Holy shit! On The Impossible Past is tied with the new Taxpayers album for my album of the year. You guys kick so much ass. Not too sure what to ask. Uh. Do you like Jawbreaker? And yes, I do like Jawbreaker. I'm not the biggest fan, but I certainly enjoy their music and lyrics.
Why do so many good bands come from Philly? EAST COAST FUCK YOU.
Are you on the cover of the the new glocca morra album? Why yes I am, along with Augusta Koch from Cayetano and Andy Clark from Luther!
Have seen you guys a couple times in Boston, and you guys are awesome! How does it feel to be continue 40 years of Punk Rock lengendry? I've never heard it phrased that way before. But its FUCKING AWESOME.
I have seen you guys in a few different cities, most recently in Charleston, SC. Do you ever get bored with playing some of the same songs on tour over and over? Does the energy/response from the crowd help with that? How do you keep it "fresh" to yourself? We keep it fresh by changing up the set list a little bit each night. Sometimes I do get bored, but some of the other members don't like to change it up and would rather play the same songs every night.
You're stranded on an island. Which punk band, besides Menz, do you choose to play with in a face-off in a basketball game against the Harlem Globetrotters? Sidekicks, they're pretty damn good at basketball.
So coming back to Cleveland anytime soon? How do you feel about people jumping up on stage while you're playing? I think it only happened once at the Beachland ballroom Bouncing Souls concert you played and another thing do you know what was going on with Greg Attonito he keep walking off stage? Not sure what was up with Greg. Since I don't remember I'm sure it was fine.
Love it, however no stage potatoes, no salmon jumps, and no shitty stage divers!
I guess my only question is, each album your sound becomes a bit more polished, a little cleaner and a little less aggressive. Is this an intentional thing? I don't mean that you're becoming watered down or anything, just curious. And yes it's an intentional thing, in the sense that we are writing the songs. We didn't get together and say, "Hey need to polish this shit up so we can be famous." The song writing process itself has just taken that road. The older we get the less aggressive we are becoming. Well I shouldn't say less aggressive, just the way we express that aggression is becoming more focused and...different.
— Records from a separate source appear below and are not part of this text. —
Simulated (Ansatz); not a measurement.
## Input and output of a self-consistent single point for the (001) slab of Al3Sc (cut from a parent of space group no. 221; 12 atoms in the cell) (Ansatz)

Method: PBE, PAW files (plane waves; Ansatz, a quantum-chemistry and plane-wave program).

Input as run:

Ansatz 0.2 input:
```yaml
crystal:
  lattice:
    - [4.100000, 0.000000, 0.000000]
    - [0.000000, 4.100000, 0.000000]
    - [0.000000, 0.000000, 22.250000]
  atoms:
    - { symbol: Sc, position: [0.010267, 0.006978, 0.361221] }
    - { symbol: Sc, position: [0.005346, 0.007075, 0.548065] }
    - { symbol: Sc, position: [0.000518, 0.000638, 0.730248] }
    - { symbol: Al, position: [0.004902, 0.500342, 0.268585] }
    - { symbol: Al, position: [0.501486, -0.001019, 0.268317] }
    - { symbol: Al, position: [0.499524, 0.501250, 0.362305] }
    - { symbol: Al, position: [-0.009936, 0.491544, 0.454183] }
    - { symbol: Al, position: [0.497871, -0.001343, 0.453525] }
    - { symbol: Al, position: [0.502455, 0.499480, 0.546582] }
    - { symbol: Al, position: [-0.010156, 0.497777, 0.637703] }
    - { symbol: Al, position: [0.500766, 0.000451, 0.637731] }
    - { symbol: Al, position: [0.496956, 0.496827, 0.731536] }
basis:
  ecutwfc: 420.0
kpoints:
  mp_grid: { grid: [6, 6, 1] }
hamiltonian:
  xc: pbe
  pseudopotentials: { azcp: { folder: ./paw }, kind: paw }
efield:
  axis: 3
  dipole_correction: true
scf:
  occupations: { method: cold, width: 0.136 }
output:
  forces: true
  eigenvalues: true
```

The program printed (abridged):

I got blood on my baseball tee I got from a show you played in Lansing a while back. Come play a show in Flint so I can buy a new one? That's pretty bad ass. and Yes.
Were there any major changes in the way the band works between Chamberlain and Impossible? Chamberlain was great but Impossible is stunning. Obviously you are now on Epitaph, but I'm asking about songwriting. Well we were able to afford spending a long time sequestered with the intention of writing. We didn't have to work jobs while we were writing, we just had to work really hard and write all day. I think that definitely had something to do with it. We also tried to write the album as more of an album than a collection of songs.
Which album are you most proud of? I noticed you're listening to Tigers Jaw. Check out Three Man Cannon, my buddy is releasing a split for them. I'm most proud of our most recent album, On the Impossible Past.
I also happen to be very close friends with Three Man Cannon AND Lee Corey Oswald!
Do you notice any personalities about different cities or scenes as you travel? I'm curious specifically about Minneapolis, but are there differences in crowds in different parts of the country? Picking apart the subtle cultural differences based on geography is probably my favorite part of being on tour. People have subtle accents only a few miles away from each other. People have different festivals, eat different things, have different names for things, different expressions, its all really interesting. It could be because a certain immigrant group came there, or a certain industry was popular there. It's like a cool hands on kind of anthropology haha.
Minneapolis crowds are interesting. There are a lot of bearded tattooed men and tattooed ladies who drink plenty and love music. Everyone who I've met is also really nice and very funny. I think they're a bit spoiled up there too haha. It's hard to win them over.
What made you guys invite the front bottoms to tour with you? I am a huge front bottoms fan and am so excited you guys showed them love! Their incredible music made us bring them! Turns out they are really fun guys too. We just got to hang again the other day.
How fucking mind blowing was it to tour with Propagandhi? They seem like awesome guys. One of the best shows I have been to. MINDBLOWING.
Such a tight band. They are also stand up people. They knew all of our names within hours, and they practice what they preach. Oh and they're hilarious and have the best Canadian accents ever. I wish them everything in the world.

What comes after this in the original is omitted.